Japan Tsunami A massive 8.9/9.0 magnitude earthquake hit the Pacific Ocean nearby Northeastern Japan at around 2:46pm on March 11 (JST) causing damage with blackouts, fire and tsunami. The violent wall of water swept away houses, cars and ships. Fires burned out of control. Power to a cooling system at a nuclear power plant was knocked out, forcing thousands to flee. A boat was caught in the vortex of a whirlpool at sea. The death toll rose steadily throughout the day, but the true extent of the disaster was not known because roads to the worst-hit areas were washed away or blocked by debris and airports were closed.
The earthquake and tsunami have caused extensive and severe damage in Northeastern Japan, leaving thousands of people confirmed dead, injured or missing, and millions more affected by lack of electricity, water and transportation.

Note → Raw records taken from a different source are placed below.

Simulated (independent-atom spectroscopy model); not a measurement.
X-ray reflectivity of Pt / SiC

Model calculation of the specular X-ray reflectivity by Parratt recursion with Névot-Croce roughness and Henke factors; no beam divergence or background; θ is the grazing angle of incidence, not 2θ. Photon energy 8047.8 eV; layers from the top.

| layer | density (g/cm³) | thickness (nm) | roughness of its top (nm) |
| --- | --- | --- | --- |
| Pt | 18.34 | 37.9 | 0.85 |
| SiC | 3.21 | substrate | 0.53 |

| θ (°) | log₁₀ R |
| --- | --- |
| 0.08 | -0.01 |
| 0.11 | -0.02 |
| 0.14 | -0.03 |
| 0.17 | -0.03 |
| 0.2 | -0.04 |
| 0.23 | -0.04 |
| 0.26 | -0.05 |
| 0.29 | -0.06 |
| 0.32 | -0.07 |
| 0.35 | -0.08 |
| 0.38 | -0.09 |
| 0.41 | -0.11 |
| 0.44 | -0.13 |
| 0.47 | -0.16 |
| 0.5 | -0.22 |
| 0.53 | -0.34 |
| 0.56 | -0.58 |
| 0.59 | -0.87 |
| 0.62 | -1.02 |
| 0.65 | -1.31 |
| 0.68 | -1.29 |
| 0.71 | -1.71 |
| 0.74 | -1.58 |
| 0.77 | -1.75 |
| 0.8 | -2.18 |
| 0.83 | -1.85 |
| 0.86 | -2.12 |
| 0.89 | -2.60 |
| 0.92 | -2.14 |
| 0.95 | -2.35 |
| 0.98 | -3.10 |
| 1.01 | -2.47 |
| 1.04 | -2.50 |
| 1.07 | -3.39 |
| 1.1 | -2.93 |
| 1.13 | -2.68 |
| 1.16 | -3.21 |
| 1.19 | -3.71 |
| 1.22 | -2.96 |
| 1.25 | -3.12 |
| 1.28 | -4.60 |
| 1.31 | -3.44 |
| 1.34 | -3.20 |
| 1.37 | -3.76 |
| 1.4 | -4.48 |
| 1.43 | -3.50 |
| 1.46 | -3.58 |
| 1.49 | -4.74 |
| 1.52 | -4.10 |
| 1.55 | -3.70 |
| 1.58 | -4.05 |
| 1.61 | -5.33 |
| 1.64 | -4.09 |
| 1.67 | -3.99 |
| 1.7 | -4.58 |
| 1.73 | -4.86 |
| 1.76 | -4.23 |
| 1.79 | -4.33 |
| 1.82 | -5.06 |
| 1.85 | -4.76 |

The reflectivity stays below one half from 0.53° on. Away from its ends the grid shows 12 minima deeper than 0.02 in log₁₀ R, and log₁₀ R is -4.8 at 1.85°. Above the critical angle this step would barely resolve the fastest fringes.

The quake was the fifth-largest in the world since 1900 and nearly 8,000 times stronger than the one which devastated Christchurch, New Zealand. Around the northern coastal region of Tohoku, the Government reported that 2,852 buildings were destroyed and over 40,000 damaged either by earthquakes, tsunami or fire. The tsunami waves caused the greatest destruction; and an estimated 5,000 houses remain inundated with water in Iwate. In Sendai city of Miyagi 2,700 houses have been washed away, and 1,800 houses destroyed in Fukushima. The number of houses destroyed is also expected to increase as Government assessment teams gain access. 1,647 confirmed dead. 1,990 injured. More than 10,000 still missing. Japan is also facing a nuclear crisis: The quake damaged a nuclear power plant on the coast 240 km (150 miles) north-east of Tokyo. Radiation levels are rising after four explosions at the plant and at least three reactors are in danger of total meltdown. The coast has been hit by more than 150 aftershocks. Entire towns were wiped off the map. Houses, cars, ships, buildings were washed away, roads buckled, highways collapsed, power lines tangled, railway tracks damaged. Japan Rail suspended services in Tohoku and Yamagata, as well as on its Akita bullet-train lines. But there is still hope! Coastguards in Japan have rescued a dog from the top of a house washed out to sea by the earthquake and subsequent tsunami that hit the country's north-east coast three weeks ago.